If you're uncomfortable with me citing Superman as a source on theological matters, let me direct you to the 58th chapter of the Book of Isaiah, where the prophet speaks of God's disappointment that the people: " . . . ask of me the ordinances of justice; they take delight in approaching to God.
"Wherefore have we fasted, say they, and thou seest not? wherefore have we afflicted our soul, and thou takest no knowledge?" -- Verses 2-3 (King James Version).
The people have the arrogance to believe that their ritual acts ought to compel God to reward them with an easy life. This is a foolish conceit. God mocks them by asking what they've done to end suffering on earth besides their fasting: "Is it such a fast that I have chosen? a day for a man to afflict his soul? is it to bow down his head as a bulrush, and to spread sackcloth and ashes under him? wilt thou call this a fast, and an acceptable day to the Lord?
"Is not this the fast that I have chosen? to loose the bands of wickedness, to undo the heavy burdens, and to let the oppressed go free, and that ye break every yoke?

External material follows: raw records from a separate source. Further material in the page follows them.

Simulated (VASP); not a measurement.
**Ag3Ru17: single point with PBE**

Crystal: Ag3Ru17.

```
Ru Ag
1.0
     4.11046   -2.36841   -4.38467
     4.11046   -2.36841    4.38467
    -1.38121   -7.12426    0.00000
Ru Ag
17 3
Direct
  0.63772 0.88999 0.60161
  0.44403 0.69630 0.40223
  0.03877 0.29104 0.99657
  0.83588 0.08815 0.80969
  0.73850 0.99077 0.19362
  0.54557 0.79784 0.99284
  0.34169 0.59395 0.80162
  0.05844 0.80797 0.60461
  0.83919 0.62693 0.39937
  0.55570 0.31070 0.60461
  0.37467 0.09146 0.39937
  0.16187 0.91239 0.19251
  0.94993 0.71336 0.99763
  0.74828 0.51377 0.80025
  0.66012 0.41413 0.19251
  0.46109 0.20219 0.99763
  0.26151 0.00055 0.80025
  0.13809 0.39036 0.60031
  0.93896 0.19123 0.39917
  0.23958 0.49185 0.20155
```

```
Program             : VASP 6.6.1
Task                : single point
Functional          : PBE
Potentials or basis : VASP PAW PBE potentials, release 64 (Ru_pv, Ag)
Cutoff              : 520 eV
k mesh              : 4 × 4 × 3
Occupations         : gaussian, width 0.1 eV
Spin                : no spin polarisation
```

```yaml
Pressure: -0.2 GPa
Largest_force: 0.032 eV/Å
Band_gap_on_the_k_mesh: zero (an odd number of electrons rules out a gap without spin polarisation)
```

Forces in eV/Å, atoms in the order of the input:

"Is it not to deal thy bread to the hungry, and that thou bring the poor that are cast out to thy house? when thou seest the naked, that thou cover him; and that thou hide not thyself from thine own flesh?" -- Verses 5-7 (King James Version)
God then gives the prophet the words of consolation that take some of the sting out of God's caustic comments on the hypocrisy of fasting while living a life of moral indifference. God waits for the day when we do not expect God to take away the sufferings that are a natural part of life.